Keller Williams pulls together

Agents use RED Day to clean up Leschi Park

Keller Williams pulls together

Keller Williams pulls together

Agents with the Ben Kinney Team at Keller Williams Realty spent this year’s RED Day pulling weeds and invasive ivy and blackberry out of Leschi Park.

Short for Renew, Energize and Donate, RED Day is an annual day of service for all Keller Williams Realty offices around the world.

“All the offices close on this day, and we all have our RED Day committees to decide what ours is,” said Christi Webster, director of operations for the Ben Kinney Team. “One of our agents lives right by here, and I think she was talking to the parks department.”

That was managing broker Janice Brown, who is also president of the Leschi Community Council.

Webster said her team volunteered with Mary’s Place and the YMCA for food and Mother’s Day baskets last year, and had a work party at Camp Long in West Seattle the year before that. Parks are a good fit for RED Day, she said, because it’s easy to get volunteers all together in one place.

“There’s all kinds of really cool history about the park,” Darcy Thompson told volunteers before the cleanup started on May 10.

A neighborhood volunteer and member of the Friends of Frink Park, Thompson said Leschi is one of Seattle’s older parks.

Seattle’s old trolley line terminated there, the trestle still visible behind on the west end. People would get off and walk down to Lake Washington to catch a ferry to Mercer Island or the Eastside, Thompson said.

Developers had held on to the land for a number of years, building around it and using the park to offer various amenities. It had housed elk and other wildlife, Thompson said. When the land was granted to the City of Seattle, the animals were moved to Woodland Park for its new zoo.

Leschi Park celebrated 100 years as a public park in 2003.

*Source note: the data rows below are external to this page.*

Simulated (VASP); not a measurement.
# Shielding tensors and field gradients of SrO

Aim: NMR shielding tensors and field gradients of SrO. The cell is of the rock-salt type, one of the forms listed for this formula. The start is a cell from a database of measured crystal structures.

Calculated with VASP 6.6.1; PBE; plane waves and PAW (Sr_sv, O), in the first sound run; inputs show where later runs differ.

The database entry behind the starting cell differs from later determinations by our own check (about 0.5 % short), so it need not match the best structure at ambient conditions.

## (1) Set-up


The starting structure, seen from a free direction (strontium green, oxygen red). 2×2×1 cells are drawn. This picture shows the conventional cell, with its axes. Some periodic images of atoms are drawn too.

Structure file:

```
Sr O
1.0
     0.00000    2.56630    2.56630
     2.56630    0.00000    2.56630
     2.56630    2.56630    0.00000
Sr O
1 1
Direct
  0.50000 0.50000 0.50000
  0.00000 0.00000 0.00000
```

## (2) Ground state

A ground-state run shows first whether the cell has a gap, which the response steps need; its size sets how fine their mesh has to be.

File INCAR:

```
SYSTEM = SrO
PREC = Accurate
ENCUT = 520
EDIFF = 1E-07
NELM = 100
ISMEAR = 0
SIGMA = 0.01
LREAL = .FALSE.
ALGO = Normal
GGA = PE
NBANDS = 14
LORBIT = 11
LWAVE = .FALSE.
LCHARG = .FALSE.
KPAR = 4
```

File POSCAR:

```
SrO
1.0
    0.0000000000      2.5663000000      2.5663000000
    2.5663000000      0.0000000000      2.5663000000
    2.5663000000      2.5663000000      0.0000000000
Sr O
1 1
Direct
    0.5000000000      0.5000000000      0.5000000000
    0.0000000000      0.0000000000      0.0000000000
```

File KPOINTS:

Volunteers have historically focused on Upper Leschi Park, where it connects to Frink Park, said John Barber, who has been the Parks and Greenspace Committee chair for the Leschi Community Council since 1983. Fighting blackberries on the Cable Car Bridge Pathway has been an ongoing battle for the past 15 years, he said.

At 18 1/2 acres, Leschi Park’s needed plant and weeding maintenance is a tough job, and not something Seattle Parks and Recreation can take on alone, Barber said; that’s why volunteer support is so important.